Monday, June 13, 2011

PARIS Part I: A Parisian Homecoming

More than two years after returning to the US from my semester in Paris, the opportunity to go back came in the form of a week-long vacation with great friends. I had a mix of excitement and anxiety leading up to my trip, concerned my French would be too rusty and that I might not remember how to get around. Once I took out my suitcase and started packing, all that apprehension melted away. . .
I arrived at CDG in Terminal 2 which I know very well after bringing my father to the airport after a visit and leaving from Terminal 2 at the end of the semester. After getting my bag I knew just where to go to get on the RER B into Paris. Once settled on the train I was on my way with an indelible smile across my face; ready for vacation, ready to start a sort-of homecoming.

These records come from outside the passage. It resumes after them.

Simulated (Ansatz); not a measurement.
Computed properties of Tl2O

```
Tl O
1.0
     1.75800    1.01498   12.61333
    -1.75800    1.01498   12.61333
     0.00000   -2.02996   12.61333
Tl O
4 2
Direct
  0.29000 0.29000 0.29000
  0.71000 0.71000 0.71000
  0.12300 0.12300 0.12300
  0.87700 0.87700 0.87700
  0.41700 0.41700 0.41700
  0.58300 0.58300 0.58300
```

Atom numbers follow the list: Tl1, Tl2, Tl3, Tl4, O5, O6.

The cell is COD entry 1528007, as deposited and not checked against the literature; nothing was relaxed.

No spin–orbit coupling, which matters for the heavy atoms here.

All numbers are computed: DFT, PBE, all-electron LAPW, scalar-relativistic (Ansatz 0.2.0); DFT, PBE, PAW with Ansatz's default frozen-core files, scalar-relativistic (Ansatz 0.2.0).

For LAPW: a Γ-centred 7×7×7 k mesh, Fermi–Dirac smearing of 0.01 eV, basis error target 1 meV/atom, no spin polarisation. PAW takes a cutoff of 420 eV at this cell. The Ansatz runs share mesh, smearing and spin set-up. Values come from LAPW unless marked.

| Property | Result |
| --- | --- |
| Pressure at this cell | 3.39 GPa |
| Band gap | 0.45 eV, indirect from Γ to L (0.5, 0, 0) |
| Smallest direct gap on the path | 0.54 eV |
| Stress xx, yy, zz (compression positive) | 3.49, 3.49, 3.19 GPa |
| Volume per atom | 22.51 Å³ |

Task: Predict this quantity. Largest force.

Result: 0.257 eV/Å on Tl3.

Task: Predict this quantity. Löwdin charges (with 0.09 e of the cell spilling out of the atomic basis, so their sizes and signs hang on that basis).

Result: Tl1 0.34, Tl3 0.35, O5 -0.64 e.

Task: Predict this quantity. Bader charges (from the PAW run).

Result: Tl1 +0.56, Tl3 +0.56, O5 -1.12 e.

Now, when I was studying abroad I was in Paris for four months I used a NaviGo (a month-long unlimited metro card) for getting around the city. Unlike Metrocards in NYC if you have a NaviGo you have to put your picture and name on it. Metro riders can be fined if they don't have a picture on their NaviGo or if they don't have a cancelled one-way ticket from entering the subway. In four months time I never had a ticket or my NaviGo checked for validity.
My first RER ride into the city this time around the SNCF agents came on the train to check tickets almost immediately! I also had them checked a second time coming out of the Metro in Montmartre on Friday night of our trip. Maybe they're just cracking down more due to the economy, but I thought it was pretty crazy! 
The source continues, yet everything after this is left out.